No doubt, the board got off to a slow start. It needed to meet certain legal requirements and had to develop a charter and bylaws. (It's only equivalent is the President's Foreign Intelligence Advisory Board, created by former President Dwight Eisenhower).

In March the board divided itself into several subgroups -- jobs, energy, financial markets and regulation, housing, retirement. In late March, Obama also gave the board the task of coming up with tax change proposals by December.

Officials say they have not been waiting for Wednesday's quarterly meeting to offer suggestions to the administration. Board members say they exchange ideas during teleconferences held weekly or every other week; Goolsbee serves as a conduit. In some instances, board members have met directly with Obama or Geithner or Summers.

Members of the financial subgroup, for instance, were called into the Roosevelt Room in the White House in mid-March to discuss financial markets with Obama, Summers and Obama senior adviser Valerie Jarrett. Volcker has been in to see Obama about 10 times and spoken to him on the phone even more frequently, aides say.

"New things take time," said advisory board member Robert Wolf, chairman and CEO of UBS Group Americas and one of the participants in the meeting with Obama in March. "But I think the exchange is starting to work in a much more fluid fashion."

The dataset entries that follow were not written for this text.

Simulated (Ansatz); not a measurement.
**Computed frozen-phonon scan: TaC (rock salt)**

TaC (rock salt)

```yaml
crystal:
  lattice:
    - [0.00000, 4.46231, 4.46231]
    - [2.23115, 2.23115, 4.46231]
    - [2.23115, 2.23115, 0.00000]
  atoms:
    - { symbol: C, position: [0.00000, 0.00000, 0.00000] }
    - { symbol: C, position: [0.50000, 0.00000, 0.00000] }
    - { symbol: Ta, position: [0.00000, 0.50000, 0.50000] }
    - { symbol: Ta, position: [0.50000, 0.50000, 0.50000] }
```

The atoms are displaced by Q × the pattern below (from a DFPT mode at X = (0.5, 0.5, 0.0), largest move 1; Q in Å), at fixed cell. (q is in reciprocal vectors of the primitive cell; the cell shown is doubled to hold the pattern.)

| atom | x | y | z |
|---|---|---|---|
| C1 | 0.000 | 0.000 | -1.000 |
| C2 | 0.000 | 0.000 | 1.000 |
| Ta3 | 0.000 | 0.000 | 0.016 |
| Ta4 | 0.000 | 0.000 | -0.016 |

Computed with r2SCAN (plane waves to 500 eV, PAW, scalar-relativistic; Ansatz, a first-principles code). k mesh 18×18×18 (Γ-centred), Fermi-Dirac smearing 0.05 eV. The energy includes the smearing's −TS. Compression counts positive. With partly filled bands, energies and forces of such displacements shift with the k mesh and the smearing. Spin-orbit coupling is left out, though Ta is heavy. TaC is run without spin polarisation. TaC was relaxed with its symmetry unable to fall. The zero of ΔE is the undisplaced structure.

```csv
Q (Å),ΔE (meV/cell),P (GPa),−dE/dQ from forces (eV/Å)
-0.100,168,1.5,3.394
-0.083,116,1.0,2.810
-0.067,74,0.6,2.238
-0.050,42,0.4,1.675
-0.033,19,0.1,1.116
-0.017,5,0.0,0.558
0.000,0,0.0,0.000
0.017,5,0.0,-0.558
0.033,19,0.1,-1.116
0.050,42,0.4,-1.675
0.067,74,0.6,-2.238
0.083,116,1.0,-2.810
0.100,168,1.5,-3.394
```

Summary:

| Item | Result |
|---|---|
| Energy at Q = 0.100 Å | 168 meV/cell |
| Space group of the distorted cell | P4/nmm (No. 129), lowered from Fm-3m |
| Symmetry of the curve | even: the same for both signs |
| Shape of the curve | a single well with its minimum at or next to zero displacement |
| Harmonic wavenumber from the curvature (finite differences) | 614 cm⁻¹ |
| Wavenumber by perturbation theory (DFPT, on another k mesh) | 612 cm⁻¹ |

To be sure, the administration did not wait for the board to be fully constituted before attacking the economic crisis. Obama has made big moves on banking, autos and mortgage relief. Geithner proposed new regulations on complex financial instruments last week. Obama's budget, updated last week, is a blueprint of his policy initiatives.

"It was never the intention of this advisory board to be a shadow Treasury," Goolsbee said. "That's not the purpose. The purpose of this thing is to be the economic equivalent of the president's Blackberry."

Added board member William Donaldson, a former Securities and Exchange Commission chairman: "I don't think any of us have hesitated to communicate our views, particularly on things that haven't been decided yet. But if there is stuff in the works that we might disagree with, we make our views known. That's part of what the president wanted."